PHILADELPHIA – March 31, 2026 – The Middle East Forum (MEF) today announced the appointment of Aymenn Jawad Al-Tamimi as director of its new Syria office. Based in Aleppo, Al-Tamimi produces in-depth field reports that provide objective, on-the-ground coverage of Syria’s political transition—with a particular focus on the status of the country’s religious and ethnic minorities—to inform policymakers and wider audiences during this critical juncture in post-Assad Syria.
Al-Tamimi’s January 2026 field report from the Kurdish region of Afrin received widespread acclaim for its balanced assessment of efforts to secure the return of Kurdish inhabitants displaced during Turkey’s 2018 invasion, while also documenting ongoing challenges, including the lingering presence of former Turkish-backed “Syrian National Army” networks and the precarious situation facing the region’s Yezidi minority. More recently, Al-Tamimi authored an in-depth eyewitness report for the Middle East Quarterly on the Twelver Shia minority villages of Nubl and al-Zahra in the Aleppo countryside, examining how these isolated communities are navigating the post-Assad period.

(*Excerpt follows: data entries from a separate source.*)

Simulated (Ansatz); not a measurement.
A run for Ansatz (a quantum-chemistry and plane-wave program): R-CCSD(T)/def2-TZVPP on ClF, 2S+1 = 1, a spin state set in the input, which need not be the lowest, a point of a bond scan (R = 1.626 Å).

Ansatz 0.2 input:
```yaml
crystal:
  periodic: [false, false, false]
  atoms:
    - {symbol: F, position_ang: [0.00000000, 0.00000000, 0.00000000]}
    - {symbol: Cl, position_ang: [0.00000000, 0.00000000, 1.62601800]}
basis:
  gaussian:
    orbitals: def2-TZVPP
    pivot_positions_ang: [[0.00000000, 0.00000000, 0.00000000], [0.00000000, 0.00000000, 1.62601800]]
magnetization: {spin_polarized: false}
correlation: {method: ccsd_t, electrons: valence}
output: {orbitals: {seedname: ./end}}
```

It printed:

“Aymenn is one of the few analysts working today who combines genuine Arabic-language fluency, deep archival expertise, and a willingness to spend extended periods in difficult and sometimes dangerous field conditions,” said Jonathan Spyer, MEF’s director of research and editor of the Middle East Quarterly. “His appointment gives the Forum a permanent, credible presence inside Syria at a time when most organizations are relying on remote analysis. The quality of his Afrin and Nubl reports speaks for itself—this is the kind of rigorous, ground-level work that is simply unavailable anywhere else.”
“Syria’s transition will be defined by whether its minorities—Kurds, Yezidis, Twelver Shia, Christians, Druze, Alawites—are protected or erased,” said Gregg Roman, MEF’s executive director. “We opened our Syria office because the decisions being made right now in Aleppo, Afrin, and the countryside will determine whether this transition produces a pluralistic state or a new form of sectarian consolidation. Aymenn’s work ensures that those decisions are documented, analyzed, and placed in front of the people who can act on them.”
Al-Tamimi is a historian, Arabic translator, and analyst. A graduate of Brasenose College, Oxford University, he earned his Ph.D. from Swansea University, where his dissertation on historical narratives in Islamic State propaganda received the James Callaghan Thesis Prize for best doctoral thesis in 2024–25. His research focuses primarily on Iraq, Syria, and jihadist groups, and he maintains a widely cited archive of internal Islamic State administrative documents. He has been quoted in the New York Times, the Wall Street Journal, the Washington Post, and Agence France-Presse, among other outlets. His published works include a translation and study of Fatḥ al-Andalus (Routledge, 2025).